Weak constitution

25 Jun 09
PHILIP JOHNSTON | John Bercow’s election as Speaker has been seen as the triumph of the common man over the old Etonian. In reality, Parliament is in serious danger.

John Bercow’s election as Speaker has been seen as the triumph of the common man over the old Etonian. In reality, Parliament is in serious danger.

There was a time when to have been to Eton was a portal to power and influence. Now, attending the school that supplied 19 former prime ministers – and educated the man who might well be the next occupant of Number 10 – can be a handicap. In the contest to become the new Speaker of the House of Commons, the characteristics that most counted against Sir George Young would once have been considered advantages: he is an Old Etonian baronet who went to Christ Church, Oxford.

He was beaten to the post by the son of a taxi driver who went to Essex University. Leaving aside some of the political shenanigans that were going on (such as Labour MPs exacting revenge for the way Michael Martin was forced out) John Bercow was seen as the ‘modern’ candidate. His demotic antecedents were considered by many MPs to be more in keeping with twenty-first century Britain.

Furthermore, he is said to be emblematic of the wider reforms that are needed to rescue Parliament from the fusty institution it has remained, with its arcane language, men in tights and old-fashioned ways.

This, at any rate, is the narrative that surrounds the elevation of Bercow; and it is complete rubbish. His background is less privileged than Young’s but, measured against that of his predecessor, who grew up in a Glasgow tenement, it was positively middle class. Bercow does not represent a social advance, any more than Young, had he won, would have been a nineteenth century throwback.

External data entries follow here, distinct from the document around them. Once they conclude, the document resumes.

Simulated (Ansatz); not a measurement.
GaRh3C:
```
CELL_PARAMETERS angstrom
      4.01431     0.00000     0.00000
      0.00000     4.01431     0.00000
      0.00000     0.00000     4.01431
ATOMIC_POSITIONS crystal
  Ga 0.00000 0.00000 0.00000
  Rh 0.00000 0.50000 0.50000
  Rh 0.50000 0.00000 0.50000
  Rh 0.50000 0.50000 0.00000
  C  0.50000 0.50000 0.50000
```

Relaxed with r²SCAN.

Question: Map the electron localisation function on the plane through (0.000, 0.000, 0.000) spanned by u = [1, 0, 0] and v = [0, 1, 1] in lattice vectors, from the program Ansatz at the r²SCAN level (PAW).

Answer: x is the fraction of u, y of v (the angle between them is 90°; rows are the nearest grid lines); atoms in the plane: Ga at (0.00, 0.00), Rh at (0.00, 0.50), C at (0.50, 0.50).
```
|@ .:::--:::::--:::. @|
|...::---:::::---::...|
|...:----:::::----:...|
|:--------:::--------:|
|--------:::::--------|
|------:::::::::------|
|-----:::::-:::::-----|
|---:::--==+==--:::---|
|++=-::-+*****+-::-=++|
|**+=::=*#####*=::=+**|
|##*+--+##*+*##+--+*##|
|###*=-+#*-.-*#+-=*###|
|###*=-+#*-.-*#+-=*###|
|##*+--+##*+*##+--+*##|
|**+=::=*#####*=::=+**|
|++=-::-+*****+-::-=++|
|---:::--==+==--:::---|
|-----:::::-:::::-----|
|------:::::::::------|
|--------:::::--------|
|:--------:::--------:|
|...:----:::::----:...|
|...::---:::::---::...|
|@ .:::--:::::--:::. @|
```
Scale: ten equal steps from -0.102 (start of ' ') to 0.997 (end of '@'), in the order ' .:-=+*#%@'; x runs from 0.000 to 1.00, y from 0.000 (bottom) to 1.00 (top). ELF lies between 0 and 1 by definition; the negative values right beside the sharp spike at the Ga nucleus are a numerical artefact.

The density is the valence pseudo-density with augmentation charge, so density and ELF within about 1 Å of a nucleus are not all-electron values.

But a dangerous conclusion is being drawn from the great scandal that has engulfed the Commons and was responsible for Bercow’s unlikely elevation. It is a growing belief that we should throw the constitutional baby out with the expenses bathwater. Gordon Brown has already set out an agenda for reform that involves scrapping the Act of Settlement, disestablishing the Church of England, opening up a debate about proportional representation for elections to the Commons and electing the House of Lords. Even if an argument can be made for one or all of these reforms, to tear down a constitutional edifice so painstakingly constructed over many centuries would be madness.

Brown does not have the mandate to pursue such a radical agenda; and there are signs that even though he survived the recent attempt to dislodge him, he will be gone by the end of the year – allowing a new leader time to prepare for an election next spring.

It is arguable that the modernising fetishism of New Labour is responsible for the mess in which the Commons now finds itself – which Peter Hennessy, the constitutional historian, has said will take ten years to repair. When Labour took office in 1997, the ‘family-friendly’ reforms changed the hours of sitting and curtailed the parliamentary week. The prime minister used to take questions twice a week but now does so only on a Wednesday. All legislation is timetabled, sometimes to the point where it is not scrutinised at all by MPs.

These might seem inconsequential points; but they add up to a diminution of the power of backbench MPs who increasingly regard themselves less as parliamentarians than as political hacks, a development encouraged by the animus on the Labour side against outside earnings.

The one constitutional change that is needed is to rein in the power of the Executive. And yet, for the first time since at least 1689, the Commons is surrendering the power to run its own financial affairs to an outside regulatory body, something guaranteed further to undermine its status and self-confidence.

The history of our parliamentary democracy is one of tension between the Executive – whether the monarch or the Cabinet – and Parliament. The balance has once again tipped too far towards the Executive and needs to be redressed. This does not require wholesale constitutional reform that risks entrenching the current weakness of the legislature.

If Speaker Bercow presides over the demise of an independent Parliament and the arrival of the full-time ‘modern’ professional MP, then the country may have wished the Commons had opted for the Old Etonian after all.